Monument: The arc of triumph
Monument: The reunification monument
The Arc of Triumph was erected in 1982 to honour and glorify President Kim Il Sung’s role in the resistance Japan from 1925 to 1945. Pyongyang’s Arc is modelled after the Arc de Triumph in Paris. It is the largest arch in the world, and was deliberately built to be larger than the one in Paris like Ceausescu’s Unirii Blvd. in Bucharest that had to be wider then the Champs Elyse. Inscribed in the Arch is the "Song of General Kim Il Sung", and the year 1925, when North Korean history states that Kim set out on the journey for national liberation and the year 1945, the end of World War II, which ended the Japanese occupation. The Arc of Triumph is sited on the foot of Moran Hill opposite the Kim Il Sung Stadium.

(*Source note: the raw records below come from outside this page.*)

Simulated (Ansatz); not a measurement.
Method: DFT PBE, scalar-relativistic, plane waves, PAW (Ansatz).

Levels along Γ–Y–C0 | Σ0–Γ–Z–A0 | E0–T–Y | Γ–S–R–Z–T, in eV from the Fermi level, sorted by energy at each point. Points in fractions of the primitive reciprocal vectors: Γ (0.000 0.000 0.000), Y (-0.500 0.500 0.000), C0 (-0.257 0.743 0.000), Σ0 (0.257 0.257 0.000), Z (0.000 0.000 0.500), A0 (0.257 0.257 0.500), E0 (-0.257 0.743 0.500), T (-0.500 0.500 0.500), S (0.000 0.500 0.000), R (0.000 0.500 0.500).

The Monument to the Three Charters for National Reunification was erected in 2001 to express the wish for reunification by the Korean people. The arched monument is build just outside Pyongyang over the Tongil Expressway to Panmunjom. It depicts two women in traditional Korean dresses holding a map of Korea. "Three Charters for National Reunification" refers to the north Korean reunification program defined by Kim Jung Il. The three chapters are the principles of independence, peaceful reunification and great national unity. Reunification according the North Korean vision means that the US occupation of the South should end and that one Korea should be led by Kim Il Sung.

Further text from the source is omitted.